Hearing set on teachers’ tax petition
Former district court judge and Supreme Court justice Miriam Shearing will hear the case brought by Nevada casinos against a petition to increase gaming taxes to raise $250 million a year for public schools.
A Jan. 18 hearing has been set to begin reviewing the Nevada Resorts Association challenge of the teachers association initiative petition. The Nevada State Education Association filed the petition Nov. 18 to raise the percentage fee levied on Nevada’s largest casinos.
If they can get it on the ballot and voters agree, the petition would add 3 percent to the gross gaming revenue tax now paid by casinos making more than $1 million a month. That would raise their tax rate from 6.75 percent to 9.75 percent, which association President Lynne Warne said still is one of the lowest rates in the world.
The petition is similar to one filed by NSEA in 2001. But it contained a different tax: a 4 percent tax on the profits of all Nevada businesses making more than $50,000 a year with the money dedicated to public schools.
That question was taken off the ballot by the Nevada Supreme Court for violating the law confining an initiative petition to one subject. Ironically, Shearing, who retired to become a senior judge at the end of 2004, was a member of the Supreme Court at that time and voted with the majority to take that question off the ballot.
The new petition is being challenged on the same grounds as the 2001 petition: That it covers more than one subject area and that it’s brief introductory “Explanation of Effect” is misleading and doesn’t match what the actual petition would do if added to the Constitution.
The petition contains language that attempts to prevent the state from “backing out” some of the $250 million by requiring they put at least as much general fund money into school budgets as in the previous budget cycle.
Then it requires that amount be increased every budget cycle by enrollment and inflation.
The resort association argues that would break the Nevada Plan, which has been the system for funding public schools in the state for more than 40 years “and saddle the taxpayers with an ever escalating spending obligation year after year.”

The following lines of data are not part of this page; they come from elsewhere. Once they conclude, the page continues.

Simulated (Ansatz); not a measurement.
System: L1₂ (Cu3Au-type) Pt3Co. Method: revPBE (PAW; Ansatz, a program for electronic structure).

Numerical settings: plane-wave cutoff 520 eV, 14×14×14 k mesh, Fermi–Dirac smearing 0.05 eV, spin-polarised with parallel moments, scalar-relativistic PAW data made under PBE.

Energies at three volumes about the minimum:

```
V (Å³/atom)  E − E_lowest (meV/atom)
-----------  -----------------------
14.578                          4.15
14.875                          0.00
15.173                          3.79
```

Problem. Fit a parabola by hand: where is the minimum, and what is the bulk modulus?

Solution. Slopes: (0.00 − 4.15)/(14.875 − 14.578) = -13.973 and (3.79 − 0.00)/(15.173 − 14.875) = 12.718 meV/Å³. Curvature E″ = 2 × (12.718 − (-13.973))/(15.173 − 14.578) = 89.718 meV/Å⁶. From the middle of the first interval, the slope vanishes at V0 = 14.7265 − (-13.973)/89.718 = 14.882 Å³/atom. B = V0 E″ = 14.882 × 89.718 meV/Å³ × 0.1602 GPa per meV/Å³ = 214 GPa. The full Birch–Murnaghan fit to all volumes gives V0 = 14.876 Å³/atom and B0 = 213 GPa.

They say the practical effect of that language is to take control over funding from lawmakers.
“The Legislature no longer has the discretion to determine the amount of state funds, if any, that are necessary to fund education,” it states.
“Instead, the Legislature is now required to spend a set amount of funds, even if local and federal funds are sufficient to meet the basic support guarantees set by the Legislature for each biennium.”
And the NRA argues the money per pupil isn’t equalized as it is under the Nevada plan, opening the state to potential lawsuits because of the difference that would create in funding between rich and poor counties.
NSEA argues the average tax paid by casinos around the world is more than 15 percent and that Nevada casinos, some of the most profitable on the planet, can afford the hike.
At the same time, she said when the petition was filed that Nevada’s per pupil funding is one of the nation’s lowest.
The association’s own Web site, however, puts average teacher pay in the middle with Nevada at 25th – about $43,000 a year.